Nicholas Ostrum
Biography
My research deals with postwar German energy, development and trade policy, especially as they pertain to the Global South. I am currently working on a manuscript based on my dissertation, “The Black Chimera: West Germany and the Scramble for Arab Oil, 1957-1974,” which examines West German petro-relations with several key petroleum producing states in the Middle East and Africa, namely Syria, Libya, and Nigeria. It asks how the Federal Republic of Germany (FRG) overcame its domestic crude oil scarcity through foreign trade, foreign investment and development outreach, in addition to direct diplomacy. In the process, it traces the non-military complex interdependencies generated between the FRG and the aforementioned producing states, as well as the entanglement of economic, domestic-political, and geopolitical considerations that motivated all sides. Recent publications related to this project include “Interdependency and Economic (Ir)rationality: West German-Libyan Petrorelations in the Early 1970s” in the International History Review (2021) and ‘”Which Germany Do You Come From?”: Contending German Legacies and Trade in Postcolonial Libya' in the collected volume After the Imperialist Imagination: 25 Years of Research on Global Germany and its Legacies (Peter Lang, 2020).

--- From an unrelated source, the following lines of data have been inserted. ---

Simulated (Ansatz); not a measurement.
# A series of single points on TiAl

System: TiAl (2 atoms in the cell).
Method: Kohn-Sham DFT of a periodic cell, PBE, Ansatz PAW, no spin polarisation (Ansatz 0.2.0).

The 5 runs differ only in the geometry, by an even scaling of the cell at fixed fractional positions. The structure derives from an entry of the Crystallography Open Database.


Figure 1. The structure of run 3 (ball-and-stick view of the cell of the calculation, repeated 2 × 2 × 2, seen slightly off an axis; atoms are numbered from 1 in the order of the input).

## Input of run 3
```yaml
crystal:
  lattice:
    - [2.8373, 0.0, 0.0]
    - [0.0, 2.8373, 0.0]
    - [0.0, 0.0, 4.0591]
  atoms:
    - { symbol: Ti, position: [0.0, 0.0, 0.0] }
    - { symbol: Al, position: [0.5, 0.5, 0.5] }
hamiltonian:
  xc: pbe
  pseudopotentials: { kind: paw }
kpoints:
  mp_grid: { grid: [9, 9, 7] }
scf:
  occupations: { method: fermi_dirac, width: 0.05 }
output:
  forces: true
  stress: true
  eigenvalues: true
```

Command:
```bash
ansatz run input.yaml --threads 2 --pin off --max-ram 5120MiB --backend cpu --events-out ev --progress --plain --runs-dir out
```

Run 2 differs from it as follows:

Regarding the classroom, I have taught a wide range of courses both in line with my research - the Cold War, Nazi Germany, the Holocaust – and beyond it - American History, Latin America, The Twentieth Century World, Western and World Civilizations. I begin my tenure at Kent State with surveys in World History and Postwar Europe as well as graduate seminars dealing with topics such as Energy in the Twentieth Century World.